The U.S. and China are neck and neck when it comes to having the world’s largest economy this year.
But there’s another race that’s already been won: emerging markets have overtaken developed economies when it comes to having the largest share of global GDP.
“This is clear from new IMF data released in April,” explained Jan Dehn, head of research for Ashmore Investment Management. “Clearly, both investor perceptions about and allocations to EM continue to lag far behind EM’s rapid fundamental advances.
“This is true in both equities and fixed income, but especially in fixed income, where allocations by many investors lag weighting implied by simple GDP weighting by as much as ten times,” the former Credit Suisse First Boston researcher noted in a report on Tuesday. “This suggests that EM’s long-term technicals remain extremely strong.”
According to the IMF’s April 2014 “World Economic Outlook” analysis, the emerging market’s share of global GDP hit 50.4% in 2013, up from 31% in 1980.
How did this happen?
These economies increased their share of global GDP by an average of 0.6% per year over the past 33 years, Dehn notes. And there’s no end in sight.

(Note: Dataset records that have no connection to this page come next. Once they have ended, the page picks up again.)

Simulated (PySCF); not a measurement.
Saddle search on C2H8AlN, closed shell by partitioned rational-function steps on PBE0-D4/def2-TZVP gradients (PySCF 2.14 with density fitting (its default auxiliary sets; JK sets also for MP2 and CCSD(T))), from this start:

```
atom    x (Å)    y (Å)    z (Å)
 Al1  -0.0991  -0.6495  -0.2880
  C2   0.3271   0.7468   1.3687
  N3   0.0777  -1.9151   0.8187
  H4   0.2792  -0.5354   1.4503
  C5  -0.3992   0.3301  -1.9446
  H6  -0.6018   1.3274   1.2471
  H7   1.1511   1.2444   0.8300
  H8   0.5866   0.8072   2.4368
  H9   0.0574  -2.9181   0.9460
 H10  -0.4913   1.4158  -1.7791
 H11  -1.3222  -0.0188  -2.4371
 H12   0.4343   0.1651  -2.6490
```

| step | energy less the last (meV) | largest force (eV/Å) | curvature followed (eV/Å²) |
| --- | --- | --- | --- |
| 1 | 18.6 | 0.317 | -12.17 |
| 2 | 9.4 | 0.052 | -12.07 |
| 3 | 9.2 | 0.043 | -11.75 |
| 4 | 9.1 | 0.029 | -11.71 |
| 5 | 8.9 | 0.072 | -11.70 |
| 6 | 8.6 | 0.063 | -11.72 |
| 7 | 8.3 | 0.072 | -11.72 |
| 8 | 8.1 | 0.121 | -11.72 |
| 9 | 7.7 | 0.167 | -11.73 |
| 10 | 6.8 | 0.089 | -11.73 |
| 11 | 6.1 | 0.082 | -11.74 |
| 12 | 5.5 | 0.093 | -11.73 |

“Interestingly, the IMF expects EM share of global GDP to increase at an ever faster pace going forward. According to its forecasts, EM’s share of global GDP will grow by an average of 0.7% per year from now until 2019 to reach 54.5%,” the ex-World Bank employee explained.
The allocations to these markets on the part of most central banks, sovereign wealth funds, public and private pension funds, endowments, foundations and retail investors, are “massively below” what would be implied by simple GDP weighting, Dehn writes.
As for major emerging markets, the expert points to positive conditions in China, where manufacturing is stabilizing.